At a recent Sunday morning service at his church in Los Angeles, Jason Collins swayed along with his fellow congregants to the gospel rock ballads being performed on stage. The church is a remarkably happy place, with a rustic chic design and Arcade Fire playing before the service out on the lawn, right near the coffee bar. It’s an urban believer’s paradise, and Collins appeared right at home.
Collins was going on his 10th month of basketball unemployment. He didn't receive a training camp invite, and as opening night came and went, then the Jan. 10 date when rosters rid themselves of some guaranteed contracts, the reality began to set in that he might not suit up again in the NBA.
The positive response of a handful of superstars and head coaches back in April, which seem like eons ago now, didn't change the fact that the league’s median opinion on Collins’ sexuality was still suspicious. Over the past decade, league executives have innovated many facets of their decision making, but they’re still conservative men at heart in their steadfast desire to maintain their careers. These days, few are really interested in being Walter O’Malley or Branch Rickey.
From the exterior, this was a cruel event, but for Collins it was something else entirely. He took refuge in his workouts each morning, and maintained an in-season regimen of conditioning and nutrition. But far more than that, he built a life for himself. Coming out isn't just a personal proclamation. It’s the moment you start to sculpt an identity as a gay person. In many respects, it’s Year Zero -- and for Collins, Zero was shaping up as an awesome year.
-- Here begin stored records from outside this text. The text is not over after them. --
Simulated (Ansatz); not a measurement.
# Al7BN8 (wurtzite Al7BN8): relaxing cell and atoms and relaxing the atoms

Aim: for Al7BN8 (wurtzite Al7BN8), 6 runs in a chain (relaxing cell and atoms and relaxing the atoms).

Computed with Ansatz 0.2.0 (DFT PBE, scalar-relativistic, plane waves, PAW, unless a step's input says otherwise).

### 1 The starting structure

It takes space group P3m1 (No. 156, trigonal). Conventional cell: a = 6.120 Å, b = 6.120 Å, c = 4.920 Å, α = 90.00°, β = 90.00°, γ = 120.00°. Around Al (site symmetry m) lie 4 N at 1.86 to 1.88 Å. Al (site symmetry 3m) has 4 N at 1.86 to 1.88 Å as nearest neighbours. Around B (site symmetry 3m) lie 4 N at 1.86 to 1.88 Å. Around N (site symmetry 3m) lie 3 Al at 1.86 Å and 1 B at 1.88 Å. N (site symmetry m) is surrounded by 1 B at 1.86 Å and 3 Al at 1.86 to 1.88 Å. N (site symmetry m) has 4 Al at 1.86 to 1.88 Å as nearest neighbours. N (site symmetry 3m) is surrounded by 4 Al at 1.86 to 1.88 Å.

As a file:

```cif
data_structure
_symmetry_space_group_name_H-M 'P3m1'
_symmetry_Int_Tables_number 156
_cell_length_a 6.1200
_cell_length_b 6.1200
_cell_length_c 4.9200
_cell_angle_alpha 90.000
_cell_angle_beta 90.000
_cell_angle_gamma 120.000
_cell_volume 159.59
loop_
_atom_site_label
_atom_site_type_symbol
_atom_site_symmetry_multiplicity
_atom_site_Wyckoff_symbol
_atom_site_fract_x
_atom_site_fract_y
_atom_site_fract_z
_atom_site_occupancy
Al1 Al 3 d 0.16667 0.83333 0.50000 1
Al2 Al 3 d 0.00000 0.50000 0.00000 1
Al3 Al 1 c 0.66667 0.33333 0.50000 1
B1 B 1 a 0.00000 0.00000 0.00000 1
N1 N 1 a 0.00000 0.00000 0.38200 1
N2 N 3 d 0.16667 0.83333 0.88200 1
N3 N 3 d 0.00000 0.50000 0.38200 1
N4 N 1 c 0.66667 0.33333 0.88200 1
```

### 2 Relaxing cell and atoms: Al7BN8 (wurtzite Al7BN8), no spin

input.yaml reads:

He met the world, established new friendships in different social communities around the country, and started dating. Barack and Michelle Obama reached out and pretty soon, Collins found himself at the State of the Union. From the White House to grassroots organizations, people were honoring Collins for his courage, and that's about as validating as an experience can get as a human being.
Though watching the league from afar wasn’t without frustration, Collins was loving life. As the service ended and the worshipers filed to the exits, Collins greeted a slew of people. The support was clearly both humbling and energizing. Out on the street, Collins caught up with a few friends. He was off to Washington on Monday as a guest at a state dinner for French President Francois Hollande and needed to run some errands before the trip east.
Collins will now board a plane with the Brooklyn Nets to join their drive toward the 2014 postseason. The opportunity comes 10 months after his last one, but the hiatus also unintentionally provided him time necessary to build confidence as an openly gay man, which should only help ease his transition back into life as a professional basketball player. Because no matter how warm the love, life during those first few months out of the closet can be dizzying. Your personal growth spurt occurs at warp speed, and that’s especially true if you’re an American symbol. Through it all, you build up stamina and a sense of self -- the kind of strength a person needs if he encounters conflict, skepticism or abuse.
Collins’ identity and confidence will come in handy because the spotlight is about to turn even brighter. He’ll be moving to a perfect market for his endeavor, but New York is also a media circus. Those executives who cited the media glare as a legitimate deterrent were misguided, but they weren't incorrect about its existence. Collins’ integration into the league will probably be somewhat disruptive. There will likely be awkward and obtrusive moments for some of his teammates. More and more pro athletes are ready to accept a gay teammate, but not every 24-year-old NBA player has the confidence, vocabulary or cultural sensibility to speak confidently about homosexuality.
Collins’ identity and confidence will come in handy because the spotlight is about to turn even brighter.
The morning after Joakim Noah yelled, “F--- you, f----t” at a fan in Miami during the 2011 Eastern Conference finals, the Bulls held their media availability at the team’s hotel. The big names on the roster were each surrounded by a scrum, and Noah's epithet was a hot topic. Luol Deng was asked his impression, and the vet nervously tiptoed through his response as if he was navigating a minefield. Here was a young guy who’d seen a lot in life. He’d crossed cultures, defied probabilities, been under the microscope of one of the nation’s highest-profile college programs and spent his career in a top-three media market. But “f----t,” gays in the locker room and homosexuality in general were entirely different matters.
Three years later, the Nets figure to be a lot more comfortable. Paul Pierce is a former teammate of Collins and was his most vocal supporter in the league on April 29, when Collins came out. Kevin Garnett can be unpredictable, but his obsessive devotion to team chemistry will appeal to his better nature. Jason Kidd, yet another former teammate, was a catalyst in the decision to bring the 35-year-old Collins in. With those three men facilitating the assimilation process in Brooklyn, the rest of the roster should fall in line.
It’s been a rough couple of seasons for the Nets, and despite their recent surge in the Eastern Conference standings, they haven’t done much right since Barclays Center opened. But today, they're the league leaders. In the NBA market most vulnerable to media distractions, they dismissed the media distraction canard. Instead, they’re embracing the idea that change doesn't come without disruption, and that tests of character are worth confronting.
Collins has already passed that test, and as commendable as his announcement was last spring, watching him handle the situation with grace, cultivate a life and identity, maintain his conditioning and serve as an ambassador has been affirming.
Now he gets to compete, which is the whole point.